The Creed Essential to the Life.

The comment of Mr. Badcock in another column upon Egoism’s recent criticism of what it supposed to be my attitude regarding the relation of outsiders to parents who maltreat their children was written before he had seen my rejoinder; and I judge that he must have been surprised, not to say horrified, to find me joining the enemy, bag and baggage. With the reasons which I advanced in support of my position I hope he will deal later, since his present letter does not meet them.

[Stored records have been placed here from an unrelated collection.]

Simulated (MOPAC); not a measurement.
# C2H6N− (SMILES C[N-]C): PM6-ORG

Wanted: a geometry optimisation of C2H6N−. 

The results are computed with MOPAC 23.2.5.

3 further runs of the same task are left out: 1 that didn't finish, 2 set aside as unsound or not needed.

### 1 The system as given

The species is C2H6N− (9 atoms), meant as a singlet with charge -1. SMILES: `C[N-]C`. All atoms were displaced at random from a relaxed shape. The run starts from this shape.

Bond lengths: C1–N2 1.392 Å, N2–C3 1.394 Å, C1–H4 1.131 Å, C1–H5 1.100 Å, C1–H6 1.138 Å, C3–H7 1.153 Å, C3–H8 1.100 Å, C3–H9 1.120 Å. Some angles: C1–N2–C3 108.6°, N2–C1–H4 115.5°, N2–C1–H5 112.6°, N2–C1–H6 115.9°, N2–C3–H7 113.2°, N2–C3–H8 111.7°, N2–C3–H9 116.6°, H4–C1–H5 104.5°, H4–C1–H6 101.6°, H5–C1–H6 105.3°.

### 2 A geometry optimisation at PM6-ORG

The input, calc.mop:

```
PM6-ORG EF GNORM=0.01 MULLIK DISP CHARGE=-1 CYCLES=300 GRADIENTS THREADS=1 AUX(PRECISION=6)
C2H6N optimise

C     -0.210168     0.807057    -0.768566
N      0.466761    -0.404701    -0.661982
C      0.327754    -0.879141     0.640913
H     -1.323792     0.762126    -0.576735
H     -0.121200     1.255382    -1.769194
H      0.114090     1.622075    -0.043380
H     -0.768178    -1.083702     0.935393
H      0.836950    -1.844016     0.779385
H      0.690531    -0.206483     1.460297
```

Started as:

I shall not undertake to say for Egoism whether it does or does not bow to equal liberty as a fetich, regardless of the sufferings of others that may result. But for myself I repeat what I have often said,—that I have no idols. Mr. Badcock has no occasion to discuss with me the propriety of the end at which he aims,—the disappearance of pain. That is my aim also. If I insist on the application of the equal liberty idea to every sphere of life, including the relations of parents to children, and of outsiders to both, it is because I believe that this will result on the whole in a minimum of pain. If Mr. Badcock denies it, it is incumbent upon him to show that State control, or a mixture of State and parental control, or some other method of provision for children which he may suggest, will reslut on the whole in less pain than the plan of exclusively parental control. I am ready to listen carefully to anything that he may have to say on this point. But, if he does not deny it, then I can scarcely think it worth while to make an outcry over what seems to Mr. Badcock the callousness of Egoism as long as that journal favors the very measures which Mr. Badcock and I look upon as calculated to most effectively lessen pain.

Mr. Badcock should remember that G., in the articles to which I objected some years ago, went counter to equal liberty in asserting the obligation of children to parents, whereas H., in denying the obligation of parents to children, is affirming equal liberty. There is a vital difference between the two. Both H. and G. may be cruel, or may be kind; but from a public standpoint the natures of either may well be let alone until they prompt them to favor measures that increase suffering.

As long as children are unable to make contracts, I know of no reason why they should not be put on a par with property, especially if putting them on a par with property tends on the whole to lessen their suffering, and if there is no method of dealing with them that does not put them virtually on a par with property. It certainly is very unfortunate that this is an imperfect world, and that there is no system which will absolutely abolish pain; but will not Mr. Badcock and I have to put up with the best system we can devise, even though it does fall short of our sympathetic requirements? I know people who are so sympathetic that they will rush to save a stranger in danger of immediate destruction, even though by that very act they would indirectly send a dozen friends to their death. As Herman Kuehn said in these columns, when speaking of Rita in Ibsen’s Little Eyolf, such persons are really moved, not so much by a desire to make all other people happy, as to satisfy their own desire for an activity prompted by their sympathy. It does not follow that, if our liberty principles . . . . fall short of our requirements, . . . . they must be re-cast. That depends upon whether it is possible to re-cast them so that they will be better suited to our purpose.

T.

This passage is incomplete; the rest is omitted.